EUROPE LEADS THE WAY IN SUSTAINABLE FINANCE
During the opening session, Olivier Guersent, Director-General for Financial Stability, Financial Services and Capital Markets (DG FISMA) for the European Commission, recalled that while the European Union can boast on having implemented the most advanced ESG standards to date, there is still work to be done. The origin of the European High-Level Expert Group (HLEG) on sustainable finance is meant to be moving in this direction. “A unique working group for its kind”, was pleased to say its chairman, Christian Thimann, as it is rare to be able to work with a legislator and nurture dialogue with institutional investors.

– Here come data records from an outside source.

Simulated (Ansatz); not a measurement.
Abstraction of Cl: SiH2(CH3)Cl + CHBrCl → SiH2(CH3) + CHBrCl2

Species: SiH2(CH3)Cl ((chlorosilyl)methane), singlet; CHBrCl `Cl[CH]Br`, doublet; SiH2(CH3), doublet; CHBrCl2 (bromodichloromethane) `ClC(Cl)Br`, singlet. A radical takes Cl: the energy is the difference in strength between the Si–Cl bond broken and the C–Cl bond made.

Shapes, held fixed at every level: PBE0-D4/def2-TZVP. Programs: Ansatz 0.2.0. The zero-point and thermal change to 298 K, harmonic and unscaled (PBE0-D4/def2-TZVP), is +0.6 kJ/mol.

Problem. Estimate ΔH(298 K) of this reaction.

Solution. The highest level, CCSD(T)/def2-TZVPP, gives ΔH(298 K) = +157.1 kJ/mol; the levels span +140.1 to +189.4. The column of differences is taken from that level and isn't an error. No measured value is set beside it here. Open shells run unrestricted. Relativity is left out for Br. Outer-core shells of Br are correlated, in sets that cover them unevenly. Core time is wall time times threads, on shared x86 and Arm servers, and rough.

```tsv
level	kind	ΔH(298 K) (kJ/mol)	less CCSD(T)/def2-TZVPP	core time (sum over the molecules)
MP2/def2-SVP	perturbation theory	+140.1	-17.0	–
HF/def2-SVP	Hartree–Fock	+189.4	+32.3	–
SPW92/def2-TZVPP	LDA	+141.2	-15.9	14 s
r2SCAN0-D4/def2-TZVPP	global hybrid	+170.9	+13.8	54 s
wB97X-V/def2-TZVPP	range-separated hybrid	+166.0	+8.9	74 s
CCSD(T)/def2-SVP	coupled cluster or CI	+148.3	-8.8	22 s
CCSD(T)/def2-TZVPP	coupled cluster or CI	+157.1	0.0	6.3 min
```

AN IMPACTFUL INVESTORS LUNCHEON
During the investors’ luncheon, Virginie Chapron du Jeu, Chief Financial Officer of the Caisse des Dépôts Group, noted that the deployment of climate policies, the diffusion of ESG culture and the reinforcement of sustainability standards remain decisive factors for the future of corporations and financial institutions.
CLIMACTS! MAJOR EUROPEAN INVESTORS SPRING INTO ACTION
In the Netherlands, the United Nations Sustainable Development Goals (SDGs) will be the reference framework for the €58 billion Dutch civil service pension fund, ABP. In France, the SDGs are not widely engaged, but the reporting requirements of article 173 have initiated a movement that will benefit the entire chain of actors engaged in ESG. Further north, the Norwegian Oil Fund's Ethics Board continues to define its exclusion rules while expanding its effort in shareholder dialogue, particularly through field surveys. As its engagement policy becomes more widespread, the fund has found that some companies, with whom a dialogue has already been established, are ready for real change. In the United Kingdom, various legislative advances have succeeded in pushing asset owners towards responsible long-term management. 15% of the UK Environment Agency's pension fund portfolio is already invested in climate solutions, and their separate “Targeted Opportunities Portfolio” (TOP) must comprise 5% of the total. In Germany, the responsible investment market finally seems established, according to Robert Hassler, CEO at oekom research AG, although some market players still tend to question the process rather than take action. In the end, it may be the scandals, and the fines that go with it, that will make ESG criteria fully accepted.
The day continued with a “wake-up call” exercise. Four asset managers presented their arguments, from an investor’s perspective, surrounding the digitization of the building sector, renewable energy storage, environmental externalities and ecosystem services, as well as ESG materiality analysis. Enthusiasts will surely note that, according to Hamish Chamberlayne, Head of SRI at Janus Henderson Investors, some investment opportunities in energy transition could be considered the heist of the century!
INSURING THE FUTURE
At the end of the conference, Nick Robins, Co-Director of the platform UNEP Inquiry, and François Garreau, Chairman of the Sustainable Development Commission of the French Insurance Federation (FFA ), evoked that in the face of climate change, insurers are mobilizing on a large scale. This mobilization is seen through the Sustainable Insurance Forum initiative at the regulator level, or with the new “Appeal on Climate Change” signed by 35 European and international insurer federations during the One Planet Summit.